We all want to remember a better time, when better leaders behaved better. But facts sometimes undermine myths. This August will mark the 60th anniversary of the Eisenhower Administration's destruction of Iranian democracy. It was the first time a U.S. president had the CIA destroy another country's democracy, and it wouldn't be the Eisenhower Administration's last.
As I wrote last August, the Truman Administration, under the advice of Secretary of State Dean Acheson, refused the idea of destroying Iran's democracy. Eisenhower approved it.
President Harry S. Truman and his secretary of state, Dean Acheson, sympathized with Iran's nationalist ambitions, and believed the best way to thwart Soviet expansionism was to side with the legitimate aspirations for freedom in less developed countries. Truman tried to mediate, but he and Acheson both were appalled by British intransigence. The British appealed to the World Court, and lost. Mossadegh became an international celebrity. But in late 1951, the British returned Winston Churchill to Downing Street, and in 1952, the Americans elected Dwight Eisenhower to the presidency. History was about to change.
Eisenhower himself was not enthusiastic about supporting Churchill's intentions with Iran, but his secretary of state and CIA director, the Dulles brothers, eventually convinced him otherwise. A covert operation was led by Kermit Roosevelt, Jr., grandson of late U.S. President Theodore Roosevelt, and it included creating great social unrest and the hiring of some of Iran's most notorious criminals to stage violent riots in support of the Shah, which Mossadegh, being a champion of the rights to free speech and assembly, at first did not oppose. Coupled with the economic chaos caused by a British-led international boycott against buying Iranian oil, Mossadegh's rule was weakened, and a well-bribed military then took action. A first coup attempt failed, the Shah was forced to flee to Iraq, then Rome, but before a week had expired, a second coup attempt had succeeded. All of this was coordinated by Roosevelt, mostly out of the American Embassy in Tehran. The Shah was restored, Mossadegh turned himself in, and Iranian democracy was dead.

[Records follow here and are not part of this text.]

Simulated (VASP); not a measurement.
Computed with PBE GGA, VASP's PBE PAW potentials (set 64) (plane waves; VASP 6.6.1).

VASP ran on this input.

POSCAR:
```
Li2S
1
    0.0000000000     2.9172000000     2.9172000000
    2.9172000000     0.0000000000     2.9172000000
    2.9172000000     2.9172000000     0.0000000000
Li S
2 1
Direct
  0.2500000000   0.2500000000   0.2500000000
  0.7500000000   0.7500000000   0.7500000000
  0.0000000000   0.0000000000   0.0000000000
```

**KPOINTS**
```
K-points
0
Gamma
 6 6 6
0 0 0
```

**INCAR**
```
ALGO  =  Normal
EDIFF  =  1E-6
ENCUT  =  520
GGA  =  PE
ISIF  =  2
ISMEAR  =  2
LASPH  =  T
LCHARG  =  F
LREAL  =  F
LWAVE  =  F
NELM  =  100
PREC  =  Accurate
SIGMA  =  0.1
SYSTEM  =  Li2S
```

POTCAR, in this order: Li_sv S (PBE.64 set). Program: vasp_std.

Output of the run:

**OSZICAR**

So pleased were they with their results, the Dulles brothers soon began planning their second coup, which would take place in Guatemala. Anglo-Iranian subsequently changed its name to British Petroleum. Mossadegh spent three years in prison, and the rest of his life under house arrest, in a small village where only his family and close friends were allowed to visit. The increasing repression under the Shah eventually led to his being overthrown, but it took more than two long decades, and because the Shah had so successfully crushed most secular opposition, that 1979 revolution quickly became fervently religious. Most Americans didn't understand why Iranian revolutionaries subsequently attacked the American Embassy in Tehran, taking dozens of hostages, and neither the politicians nor the media bothered to explain. But most Iranians knew that the 1953 demolition of their democracy, and the restoration of the Shah, had been planned from that very building. Many Muslims around the world also knew very well what had happened.
This is but a very brief outline, and there are many fascinating details and nuances, but understanding this history will be increasingly important, as the same neocons who so brilliantly propagandized for the so successful invasion of Iraq ramp up their pressure on President Obama to get more aggressive with Iran. It isn't much of a campaign issue, but with the theocratic Iranian regime the Eisenhower Administration made almost inevitable still pursuing the nuclear weapons that the nations that already have nuclear weapons say no one else must be allowed to have, the politics of nucelar proliferation will continue to grow more complicated and more dangerous, and Iran will remain its primary focus.
Good and decent people don't destroy democracies. Good and decent presidents don't leave a legacy of danger and horror and destruction that after sixty years haunts not only other nations but our own. But that's what Eisenhower did.